Sunday 24 February 2013

The Royal Bank of Mum and Dad


Back in the 1970s the world managed to stop the rot of recession by inventing the credit card. So people without money could spend what they did not have and banks, financial institutions and corporations could continue to amass more and more of the finite resource of money.

Fast forward to 2013. The world recession started in 2008 shows no sign of abating and banks once again do not want to lend money. So to alleviate the housing market by achieving mortgages for first time buyers, money experts are 'welcoming' the contrived intervention of the Royal Bank of Mum and Dad.

From January 13, Barclays Bank launch a product called ‘Family Springboard’, which basically allows parents to provide the financial security that the bank will not. http://www.thisismoney.co.uk/money/mortgageshome/article-2261448/Experts-welcome-mortgage-lets-parents-help-children-buy-home.html Gone are the days of the 100% mortgage and we should realise fully that the banks are just as uncertain about our job security as we are. Mark Twain was so right when he said that a banker is a person who lends you an umbrella when the sun shines but wants it back as soon as it starts raining.

I am aghast at the sheer blatant cheek of the product. It is being dressed up as a fantastic idea but it is really nothing more than dragging the hard earned savings of parents into the area of risk that the bank will happily snatch away if said mortgage is not paid on time. As the price of everything goes up and savings interest squeezed to the point of pain, mum and dad would do well to remember that their fixed income in retirement may well have to call on the money the bank wants them to lend to their children. The bank wants parents to put their future at risk at a time when they desire to take none. What does that tell you about this so-called wonder product and how the bank sees the short term future?

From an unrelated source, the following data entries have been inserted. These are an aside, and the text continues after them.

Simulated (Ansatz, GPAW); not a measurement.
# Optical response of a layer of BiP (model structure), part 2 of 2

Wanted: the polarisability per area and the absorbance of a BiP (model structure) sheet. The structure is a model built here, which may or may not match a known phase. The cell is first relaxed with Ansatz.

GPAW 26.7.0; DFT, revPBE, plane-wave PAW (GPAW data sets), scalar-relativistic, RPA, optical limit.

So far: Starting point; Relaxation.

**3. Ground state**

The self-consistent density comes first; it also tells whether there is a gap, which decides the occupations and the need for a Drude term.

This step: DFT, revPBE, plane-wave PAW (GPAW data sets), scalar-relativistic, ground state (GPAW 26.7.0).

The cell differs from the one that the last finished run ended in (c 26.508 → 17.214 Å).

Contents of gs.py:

It is a step too far and must be rejected. Naturally there will be more affluent parents who can quite easily stump up the cash without it having an impact on their financial future but these are in the minority. The pressure on many parents to use what would amount to their life savings or retirement fund is unfair and undeserving. It is the banks responsibility to lend the money and if a young person’s wages does not allow them to find the thousands of pounds required to put down a deposit, then wages will have to rise, or house prices will have to fall, or banks will have to offer 100% mortgages.

The problem is that economy does not like any of those solutions. To raise salaries will rob employers of profit, which will reduce the value of their company. If the bank of mum and dad behave like all the real banks then they will not lend out the money, which will further stagnate the housing market and push home owners into negative equity - thus stopping them from selling. This only leaves the bank to take the risk but they will only do so with extortionate interest rates or not at all. So why should mum and dad do it either?

Moodys stripped the UK of its AAA rating yesterday (22 Feb 2013) because they also know that the road to economic recovery is no certainty. And this all points to the notion that the capitalist system has hit a bottle neck, where the money most needed is hoarded but the wealthy, the powerful and the corporations seeking domination.

Is it any wonder that the banks want to squeeze every last coin from those who need it most in order to satisfy the avarice of those who need it least. This is the world economic dilemma and short of all out revolution against the money machine, we will be joining those who suffer at the bottom in poverty inside three years (2015 - 16) http://shaneward22.blogspot.co.uk/2013/01/barbault-and-depression-of-2015.html

To put it bluntly, there has to come a point where the bank of Mum and Dad closes - preferably with some money still left in it.